NYT Claim: “Wells also create waste that is not captured by recycling, because operators typically recycle only for the first several months after a well begins producing gas.”

  • All Marcellus shale natural gas sites in Pennsylvania are equipped with storage tanks that capture residual wastewater after the initial flow-back. Like all wastewater, this water is treated and disposed by reuse and recycling, deep underground injection wells or treatment and surface disposal.

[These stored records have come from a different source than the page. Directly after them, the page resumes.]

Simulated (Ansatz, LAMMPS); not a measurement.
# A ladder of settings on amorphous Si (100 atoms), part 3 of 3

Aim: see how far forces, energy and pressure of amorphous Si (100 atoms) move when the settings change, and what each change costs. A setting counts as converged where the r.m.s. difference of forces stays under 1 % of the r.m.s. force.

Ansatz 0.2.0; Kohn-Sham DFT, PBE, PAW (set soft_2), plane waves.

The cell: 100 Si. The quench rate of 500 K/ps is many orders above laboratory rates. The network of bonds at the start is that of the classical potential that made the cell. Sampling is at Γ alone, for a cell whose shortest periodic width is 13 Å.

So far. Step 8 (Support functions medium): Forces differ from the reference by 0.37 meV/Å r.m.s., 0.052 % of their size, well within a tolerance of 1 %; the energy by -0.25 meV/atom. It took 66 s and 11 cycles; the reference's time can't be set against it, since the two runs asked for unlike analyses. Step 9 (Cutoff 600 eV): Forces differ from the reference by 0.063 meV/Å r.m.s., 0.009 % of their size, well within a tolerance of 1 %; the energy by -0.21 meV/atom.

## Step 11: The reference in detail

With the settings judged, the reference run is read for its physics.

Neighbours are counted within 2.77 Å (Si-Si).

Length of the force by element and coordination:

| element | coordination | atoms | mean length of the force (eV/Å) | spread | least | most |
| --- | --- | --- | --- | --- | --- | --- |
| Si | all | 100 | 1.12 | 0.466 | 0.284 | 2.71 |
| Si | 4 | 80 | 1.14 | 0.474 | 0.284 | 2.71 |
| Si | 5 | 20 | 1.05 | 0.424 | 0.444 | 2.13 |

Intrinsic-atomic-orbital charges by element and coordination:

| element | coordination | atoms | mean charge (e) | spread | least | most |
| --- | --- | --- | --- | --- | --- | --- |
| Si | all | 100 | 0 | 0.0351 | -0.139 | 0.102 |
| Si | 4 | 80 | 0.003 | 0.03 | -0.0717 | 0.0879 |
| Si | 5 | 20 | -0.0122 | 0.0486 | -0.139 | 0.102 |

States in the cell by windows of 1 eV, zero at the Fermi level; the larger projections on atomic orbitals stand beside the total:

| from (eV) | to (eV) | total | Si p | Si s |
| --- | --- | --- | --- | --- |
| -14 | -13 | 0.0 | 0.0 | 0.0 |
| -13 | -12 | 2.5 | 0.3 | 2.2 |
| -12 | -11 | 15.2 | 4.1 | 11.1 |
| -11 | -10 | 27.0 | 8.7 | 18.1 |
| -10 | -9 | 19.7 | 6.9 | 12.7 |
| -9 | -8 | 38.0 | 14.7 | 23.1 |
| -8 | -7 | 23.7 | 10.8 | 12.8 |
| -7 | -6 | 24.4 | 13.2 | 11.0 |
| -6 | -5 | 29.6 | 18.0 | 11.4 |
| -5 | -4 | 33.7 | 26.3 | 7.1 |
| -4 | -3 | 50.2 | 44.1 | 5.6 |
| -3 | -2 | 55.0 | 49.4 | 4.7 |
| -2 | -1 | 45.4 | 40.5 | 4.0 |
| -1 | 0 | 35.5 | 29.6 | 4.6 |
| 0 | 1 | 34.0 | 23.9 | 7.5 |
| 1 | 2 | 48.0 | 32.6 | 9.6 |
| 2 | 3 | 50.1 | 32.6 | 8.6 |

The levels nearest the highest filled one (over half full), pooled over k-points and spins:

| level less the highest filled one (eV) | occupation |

NYT: Within hours, the Times was forced to make at least two factual changes to the story, including at least one direct quote:

  • Original quote from Dr. Radisav Vidic, engineering professor, University of Pittsburgh: “The wastewater that comes up from the well will, without a doubt, increase to some degree in radium and other radionuclides with each new fracking.”
  • Updated: “The wastewater that comes up from the well will likely increase to some degree in many contaminants such as salts and possibly radium and other radionuclides with each new fracking. But the data is very limited on this issue so not much is known.”
  • Original statement regarding abandonment of natural gas wells in Pennsylvania: “Though the amount of wastewater decreases over time, the wells can continue to ooze for decades, long after many of them are abandoned.”
  • Updated: “Though the amount of wastewater decreases over time, the wells can continue to ooze for decades after they have been hydrofracked. There are regulations, however, that govern how gas wells are plugged and abandoned.”
  • Marcellus Sale natural gas wells do not “ooze” for any period of time. All liquids that flow to the surface as natural gas is produced are captured in DEP regulated tanks. When a well no longer produces, it’s plugged according to strict guidelines laid out by the Pennsylvania Oil and Gas Act, section 601.210 and 25 Pa. Code Sec. 78.91 et seq.